Views from Europe’s Rosetta comet orbiter show mysterious markings appearing on the nucleus of Comet 67P in recent months, with new surface features forming within a matter of weeks, and scientists are digging into the complex causes of the cometary erosion.
Heating from the sun likely plays a large role in driving changes on the comet’s nucleus, but the story is more complex, scientists said Friday.
A sequence of images taken by Rosetta’s OSIRIS camera from May through July reveals fresh round features on the larger lobe of Comet 67P/Churyumov-Gerasimenko, in a region dubbed Imhotep marked with large boulders and smooth plains that may be covered in granular deposits.
The Imhotep region, near the comet’s equator, sees prolonged sunlight during each 12.4-hour rotation.
The changes are more subtle than the brilliant outbursts periodically captured by Rosetta’s camera as Comet 67P passed perihelion, the point in its orbit closest to the sun.
“We had been closely monitoring the Imhotep region since August 2014, and as late as May 2015, we had detected no changes down to scales of a tenth of a meter (4 inches),” said Olivier Groussin, an astronomer at the Laboratoire d’Astrophysique de Marseille, France, in a blog post on the European Space Agency’s website.
“Then one morning we noticed that something new had happened: the surface of Imhotep had started to change dramatically,” said Groussin, a co-investigator on Rosetta’s OSIRIS instrument and lead author of a paper on the discovery to be published in Astronomy and Astrophysics. “The changes kept going on for quite a while.”
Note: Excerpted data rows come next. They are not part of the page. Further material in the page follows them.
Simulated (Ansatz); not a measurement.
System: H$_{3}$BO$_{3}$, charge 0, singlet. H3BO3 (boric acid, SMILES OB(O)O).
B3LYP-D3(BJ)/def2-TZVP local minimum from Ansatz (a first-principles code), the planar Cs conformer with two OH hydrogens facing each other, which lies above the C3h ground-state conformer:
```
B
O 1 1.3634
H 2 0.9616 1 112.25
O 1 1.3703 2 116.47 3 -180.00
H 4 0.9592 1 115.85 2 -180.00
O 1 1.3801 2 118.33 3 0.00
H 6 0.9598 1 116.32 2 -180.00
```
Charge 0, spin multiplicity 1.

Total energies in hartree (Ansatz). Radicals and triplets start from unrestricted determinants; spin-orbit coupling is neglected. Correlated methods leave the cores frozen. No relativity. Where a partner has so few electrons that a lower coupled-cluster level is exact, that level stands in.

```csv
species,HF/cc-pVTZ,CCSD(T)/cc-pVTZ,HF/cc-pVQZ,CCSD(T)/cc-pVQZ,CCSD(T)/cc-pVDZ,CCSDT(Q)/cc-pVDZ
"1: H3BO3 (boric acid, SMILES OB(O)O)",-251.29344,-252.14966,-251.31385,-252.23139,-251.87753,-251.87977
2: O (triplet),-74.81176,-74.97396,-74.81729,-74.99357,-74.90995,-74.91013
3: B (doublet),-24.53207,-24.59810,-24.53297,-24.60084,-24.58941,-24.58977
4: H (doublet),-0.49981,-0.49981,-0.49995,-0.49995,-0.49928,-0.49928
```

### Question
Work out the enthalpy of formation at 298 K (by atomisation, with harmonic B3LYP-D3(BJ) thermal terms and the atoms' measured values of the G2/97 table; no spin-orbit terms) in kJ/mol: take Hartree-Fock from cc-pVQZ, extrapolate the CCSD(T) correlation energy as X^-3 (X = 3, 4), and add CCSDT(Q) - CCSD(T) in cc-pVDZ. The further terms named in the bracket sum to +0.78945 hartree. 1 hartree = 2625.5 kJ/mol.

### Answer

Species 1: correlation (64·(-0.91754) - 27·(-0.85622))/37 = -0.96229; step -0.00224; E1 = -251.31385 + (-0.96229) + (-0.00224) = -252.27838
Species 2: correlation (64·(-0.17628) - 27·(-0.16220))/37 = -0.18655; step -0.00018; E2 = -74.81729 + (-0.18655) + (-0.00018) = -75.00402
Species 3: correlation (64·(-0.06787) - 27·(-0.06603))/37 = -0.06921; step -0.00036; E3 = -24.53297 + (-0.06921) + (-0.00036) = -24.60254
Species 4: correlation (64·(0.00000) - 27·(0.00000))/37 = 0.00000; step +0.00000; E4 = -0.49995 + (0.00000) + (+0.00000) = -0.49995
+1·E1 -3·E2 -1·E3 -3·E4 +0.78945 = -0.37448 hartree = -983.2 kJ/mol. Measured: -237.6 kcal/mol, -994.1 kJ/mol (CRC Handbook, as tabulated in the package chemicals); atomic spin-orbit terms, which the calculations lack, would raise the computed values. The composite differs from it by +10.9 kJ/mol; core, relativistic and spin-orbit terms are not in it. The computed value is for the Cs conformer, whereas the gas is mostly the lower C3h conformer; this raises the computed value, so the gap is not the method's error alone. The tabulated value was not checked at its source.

The first evidence for a new feature in the Imhotep region came in an image captured June 3. By June 13, a second marking appeared nearby, and the two features reached diameters of 220 meters (721 feet) and 140 meters (459 feet) in an image recorded by Rosetta on July 2, according to ESA.
That is significant growth on a comet that measures 4.1 kilometers (2.5 miles) across on its longest axis.
A third feature also appeared July 2, and the three disturbances had merged by July 11, with another two new markings showing up.
ESA said the perimeters of the features progressed across the comet’s surface at a few tens of centimeters per hour, or about one foot per hour — equivalent to more than 20 feet every day.
“This highlights the complexity of the physical processes involved,” Groussin said.
According to the paper published in Astronomy and Astrophysics, scientists think the markings eroded a depth of up to 5 meters (16 feet) relative to surrounding terrain.
Volatile molecules just underneath the comet’s outer veneer of dust and rock heat up as it nears the sun. Comet 67P reached perihelion between the orbits of Earth and Mars on Aug. 13.
As temperatures rise on the airless nucleus, volatiles such as water ice can sublimate — turning directly from a solid to a gaseous state — and blow away from the comet.
Color images from Rosetta may show exposed ice near the rims of the expanding features eating into surrounding material in the Imhotep region, but the markings grow much faster than scientists would expect if the changes were driven only solar heating.
The surface material may be very weak, allowing the features to spread faster, or more exotic chemical processes could be aid their growth.
“We are looking forward to combining our OSIRIS observations with data from other instruments on Rosetta, to piece together the origin of these curious features,” Groussin said.
OSIRIS did not see any sign of dust being lofted from the nucleus as the surface markings manifested, but scientists have not ruled out that material eroded by the growing features made its way into space or fell back to the comet.
Scientists predicted the comet would shed material during perihelion, but the discovery of ongoing erosion in the Imhotep region was the first time Rosetta found clear-cut evidence of surface changes since the spacecraft arrived at Comet 67P in August 2014.
Rosetta has found evidence of erosion from previous perihelion passages elsewhere on the comet, scientists wrote in the paper describing the discovery.
“The dramatic changes observed on Imhotep are a spectacular event, unique to comets, with a currently unpredictable end state,” scientists wrote in Astronomy and Astrophysics. “We will continue to carefully monitor this region during the coming months to better constrain the erosion processes responsible for these changes. Registering changes on 67P remains a key scientific objective for all Rosetta instruments to better understand how comets work and evolve.”